LEGO System. 

The System of Play was selling well in several European markets, but it was still limited by the basic design of the brick. German retailers, in particular, were critical of the design and complained about the quality. So Godtfred began to redesign the basic brick that Ole had copied from Hilary Fisher Page a decade earlier.

The specific details or the inspiration behind the new design are now lost to the mists of time, but by late 1957 Godtfred had created several different prototype designs that interlocked much better than the Mursten brick.

These new designs were tested with children in Copenhagen and it turned out that the brick with round hollow tubes on the underside was their favorite. In this design the studs on top of one brick could fit between the hollow center tube and side walls underneath another brick and stay connected by friction. The tight tolerances in molding allowed the stud and tube coupling to stay attached in virtually any arrangement but still easily disassemble; a property Lego has named “clutch power.”

This new design would become the modern, or as Godtfred called it, the “real” Lego brick. It was the beginning of Lego as we know it today. (1) (1) Some of the other brick designs are included in the original patent specification and show up later; e.g. the Italian Minitalia bricks.

It would be difficult to overestimate how important this seemingly simple stud and tube coupling would become. Bricks could now be assembled in virtually any arrangement and this versatility allowed Lego to create an entire system that was much more complicated than that of the original System of Play..

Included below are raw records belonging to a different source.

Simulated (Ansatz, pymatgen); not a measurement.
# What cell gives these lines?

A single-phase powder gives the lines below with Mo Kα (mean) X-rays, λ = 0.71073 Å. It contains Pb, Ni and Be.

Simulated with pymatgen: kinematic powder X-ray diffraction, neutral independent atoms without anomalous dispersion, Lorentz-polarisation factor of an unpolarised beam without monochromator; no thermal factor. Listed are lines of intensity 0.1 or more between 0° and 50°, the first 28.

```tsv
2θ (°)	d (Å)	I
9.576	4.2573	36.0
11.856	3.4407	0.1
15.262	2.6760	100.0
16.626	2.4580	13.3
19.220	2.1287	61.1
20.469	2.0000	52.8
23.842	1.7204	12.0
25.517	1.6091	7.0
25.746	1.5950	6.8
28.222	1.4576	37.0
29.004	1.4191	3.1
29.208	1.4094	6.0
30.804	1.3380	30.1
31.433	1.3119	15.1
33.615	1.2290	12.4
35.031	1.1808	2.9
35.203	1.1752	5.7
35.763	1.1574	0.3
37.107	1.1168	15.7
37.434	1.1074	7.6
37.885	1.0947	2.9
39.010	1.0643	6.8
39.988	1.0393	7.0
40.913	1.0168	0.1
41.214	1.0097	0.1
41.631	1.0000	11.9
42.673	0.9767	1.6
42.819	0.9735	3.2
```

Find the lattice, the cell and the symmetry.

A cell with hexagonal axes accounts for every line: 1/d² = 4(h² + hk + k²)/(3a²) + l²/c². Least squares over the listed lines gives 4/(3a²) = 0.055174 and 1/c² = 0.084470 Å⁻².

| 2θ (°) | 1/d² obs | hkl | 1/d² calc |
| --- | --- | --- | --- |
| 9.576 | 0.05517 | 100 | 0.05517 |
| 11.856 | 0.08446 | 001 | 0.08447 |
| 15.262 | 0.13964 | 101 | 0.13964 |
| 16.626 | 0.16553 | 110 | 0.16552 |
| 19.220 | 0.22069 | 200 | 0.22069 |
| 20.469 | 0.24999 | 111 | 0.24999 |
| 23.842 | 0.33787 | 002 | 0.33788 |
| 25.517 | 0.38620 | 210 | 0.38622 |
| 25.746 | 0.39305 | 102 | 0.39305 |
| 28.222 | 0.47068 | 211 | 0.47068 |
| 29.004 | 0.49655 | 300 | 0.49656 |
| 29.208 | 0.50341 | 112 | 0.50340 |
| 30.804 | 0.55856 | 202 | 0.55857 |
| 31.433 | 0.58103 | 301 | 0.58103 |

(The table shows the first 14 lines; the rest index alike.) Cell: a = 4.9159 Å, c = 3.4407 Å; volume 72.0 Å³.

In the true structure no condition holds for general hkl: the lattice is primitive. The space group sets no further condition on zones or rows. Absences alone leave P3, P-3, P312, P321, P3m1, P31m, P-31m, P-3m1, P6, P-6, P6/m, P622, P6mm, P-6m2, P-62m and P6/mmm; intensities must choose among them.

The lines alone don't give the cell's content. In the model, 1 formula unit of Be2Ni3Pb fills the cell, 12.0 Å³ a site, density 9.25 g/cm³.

In 1974 Jorgen Kirk Christiansen (Kjeld's cousin, who appeared on the original System i leg boxes) calculated that six 2 × 4 bricks could be combined no less than 102,981,500 different ways. (2) (2) Jorgen made this calculation assuming only combinations that were possible when you stacked 2 × 4 bricks singly on top of each other. In 2005 the Danish mathematician Søren Eilers calculated a larger number, 915,103,765, considering any combination of the 6 bricks.

The patent

This new stud and tube coupling would prove to be the most critical innovation in the history of the company. Godtfred, realizing the value of the new design and perhaps mindful of the Kiddicraft brick a decade earlier, immediately set out to protect the new design. Along with the in-house lawyer, Ole Neilson, Godtfred presented the application to Danish Patent and Trademark Office in Copenhagen at exactly 1:58 p.m. on 28 Jan 1958.
He later applied for patents in most countries where the brick was sold. The new design would ultimately be patented in 33 countries.
Would ultimately be patented in 33 countries.

The Original Bricks

The hollow bottom 2 × 2, 2 × 3, 2 × 4, 2 × 8, 2 × 10 and 4 × 4 corner brick molds were immediately retired and were replaced by new versions with the tubes, but the 1 × 1, 1 × 2, 1 × 6 and 1 × 8 bricks, which were less dependant on the new design were not changed until the old molds wore out, a process that took several more years.

The Roofbrick

Godtfred also designed a sloped roof brick; a design that was only possible with the new stud-and-tube coupling. In 1958 the first four 45° sloped roof bricks; the 2 × 2 slope, 2 × 4 slope, 2 × 2 peak and 2 × 4 peak were introduced. In 1960 an additional nine styles were released and an entire system for constructing gabled roofs became available. Along with the window/door system it was finally possible to build realistic houses and other buildings. It was the first complete example of how tightly integrated the new system would become.

Over the years there would be many small changes to the design of the brick, some cosmetic, such as the typeface on the studs, some due to new molding requirements, and others to allow better “clutch power.” But the original 1958 brick is still fully compatible with a brick manufactured today.

System Hus

Lego continued to expand their operations and by 1958 there were 140 employees in Billund. Increasing sales resulted in a new international administration building, System Hus (the System House), as well as the installation of the company’s first telex and photocopier. In 1959 there was yet another major expansion of the Billund plant.

De system sets

Lego immediately began to promote the new brick design. However there were very few new sets in 1958. In most cases, such as with the 700/x or 300 series sets, the new System elements simply replaced the previous Mursten elements.

The Supplementary Sets

Lego had sold small add-on sets since 1954, and this became more significant when System of Play was introduced in 1955, but it wasn’t until 1956, when Lego began German sales, that they seriously began to market the supplementary sets (or “parts packs”).

These new sets consisted of from just one of two specialized pieces up to 50 small bricks and were designed to be easily collectible, inexpensive impulse purchases. And this strategy worked: early sales, particularly in Germany, went well and soon the sets became a basic component of Lego’s retail assortment. No less than half of a typical early 1960’s catalog was devoted to them. They were sold, in one form or another, in every market.

By the middle of the 1960’s, at their peak, 59 different supplementary sets were available in Europe. As their foreign markets expanded, however, the marketing and distribution of many small sets became problematic and they were gradually phased out in favor of larger sets. By the early 1970’s they were mostly replaced by “Service” sets, which were typically much smaller and available only by mail-order. These Service sets, in one form or another, continue to be sold to the present day.